Rachel Corrie verdict highlights pattern of impunity for Israeli military

Amnesty International has condemned an Israeli court’s verdict that the government of Israel bears no responsibility in the death of Rachel Corrie, saying the verdict continues a pattern of impunity for Israeli military violations against civilians and human rights defenders in the Occupied Palestinian Territories (OPT).

Amnesty says the verdict shields Israeli military personnel from accountability and ignores deep flaws in the Israeli military’s internal investigation of Corrie’s death.

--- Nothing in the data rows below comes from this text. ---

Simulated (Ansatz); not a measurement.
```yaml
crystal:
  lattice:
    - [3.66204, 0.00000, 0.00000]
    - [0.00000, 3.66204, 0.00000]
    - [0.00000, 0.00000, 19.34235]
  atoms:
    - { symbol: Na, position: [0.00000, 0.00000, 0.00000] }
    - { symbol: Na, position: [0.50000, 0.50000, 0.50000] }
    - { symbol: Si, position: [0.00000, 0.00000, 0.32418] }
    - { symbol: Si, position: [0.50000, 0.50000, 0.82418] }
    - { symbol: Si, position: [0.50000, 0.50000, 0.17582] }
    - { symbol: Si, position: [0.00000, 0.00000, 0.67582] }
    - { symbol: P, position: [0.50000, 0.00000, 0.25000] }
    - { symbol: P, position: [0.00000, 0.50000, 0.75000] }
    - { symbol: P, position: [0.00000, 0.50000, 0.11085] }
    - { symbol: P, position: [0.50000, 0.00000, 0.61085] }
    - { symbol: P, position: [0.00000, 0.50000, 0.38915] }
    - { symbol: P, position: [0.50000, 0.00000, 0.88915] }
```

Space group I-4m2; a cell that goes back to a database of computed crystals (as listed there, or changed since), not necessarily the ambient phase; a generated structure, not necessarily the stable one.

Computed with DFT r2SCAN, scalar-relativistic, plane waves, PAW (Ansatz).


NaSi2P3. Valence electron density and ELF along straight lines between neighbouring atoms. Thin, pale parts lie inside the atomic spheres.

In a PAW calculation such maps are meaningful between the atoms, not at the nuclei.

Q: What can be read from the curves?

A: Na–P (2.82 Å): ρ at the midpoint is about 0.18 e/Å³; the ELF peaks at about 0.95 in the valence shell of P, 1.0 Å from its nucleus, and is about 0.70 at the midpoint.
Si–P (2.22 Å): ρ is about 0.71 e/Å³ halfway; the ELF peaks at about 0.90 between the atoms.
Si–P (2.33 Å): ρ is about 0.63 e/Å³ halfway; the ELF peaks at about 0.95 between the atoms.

The verdict, issued by Judge Oded Gershon in the Haifa District Court yesterday, maintained that the Israeli military is not responsible for “damages caused” because the D9 Caterpillar bulldozer which killed Corrie was engaged in a combat operation in Rafah in the southern Gaza Strip on 16 March, 2003.

International humanitarian law prohibits the destruction of property unless required by imperative military necessity, and requires that in any military operation constant care is taken to protect civilians.
 
By upholding the original flawed Israeli military investigation, completed within one month of Rachel Corrie’s death in 2003, yesterday’s verdict seems to have ignored substantial evidence presented to the court, including by eyewitnesses. The full military investigation has never been made public.

Amnesty International USA Middle East and North Africa Advocacy Director Sanjeev Bery said:

“Rachel Corrie was a peaceful American protester who was killed while attempting to protect a Palestinian home from the crushing force of an Israeli military bulldozer.

“More than nine years after Corrie’s death, the Israeli authorities still have not delivered on promises to conduct a ‘thorough, credible and transparent’ investigation. Instead, an Israeli court has upheld the flawed military investigation and issued a verdict that once again shields the Israeli military from any accountability.

“Rachel Corrie was clearly identifiable as a civilian, as she was wearing a fluorescent orange vest when she was killed.
 
“She and other non-violent activists had been peacefully demonstrating against the demolitions for hours when the Israeli military bulldozer ran over her.”

Amnesty has made similar criticisms of Israel’s system of military investigations for many years. For example, the organisation has monitored the investigations carried out by IDF commanders and the Israeli military police into violations during 2008-9’s Operation “Cast Lead” in which hundreds of unarmed civilians in the Gaza Strip were killed.

Israel’s military investigations have lacked independence, impartiality, transparency, appropriate expertise and sufficient investigatory powers. The failure of both Israel and the Hamas de facto administration to conduct credible investigations into violations committed during the Gaza conflict led Amnesty to call for the situation to be referred to the International Criminal Court.

Palestinian civilians from the OPT are frequently killed or injured by the Israeli military but they or their relatives face significant barriers in accessing Israeli civil courts, which means that Israeli civil courts rarely examine the killings of civilians in the OPT, particularly those in Gaza. Steep court fees required of claimants before the case can begin are beyond the means of most Palestinians. As part of Israel’s continuing closure of the Gaza Strip, the Israeli authorities deny Palestinian victims or witnesses from Gaza permission to enter Israel to testify in court, lawyers from Gaza cannot represent clients before Israeli courts, and Israeli lawyers cannot enter Gaza to meet clients.

Amnesty has repeatedly condemned Israel’s policy of demolishing homes and other structures in the OPT, but demolitions are still routine in the occupied West Bank. More than 600 structures were demolished in 2011, resulting in the forcible eviction of almost 1,100 people. In the first seven months of 2012, the Israeli military demolished 327 structures in the West Bank, displacing 575 people, according to the UN Office for the Coordination Affairs.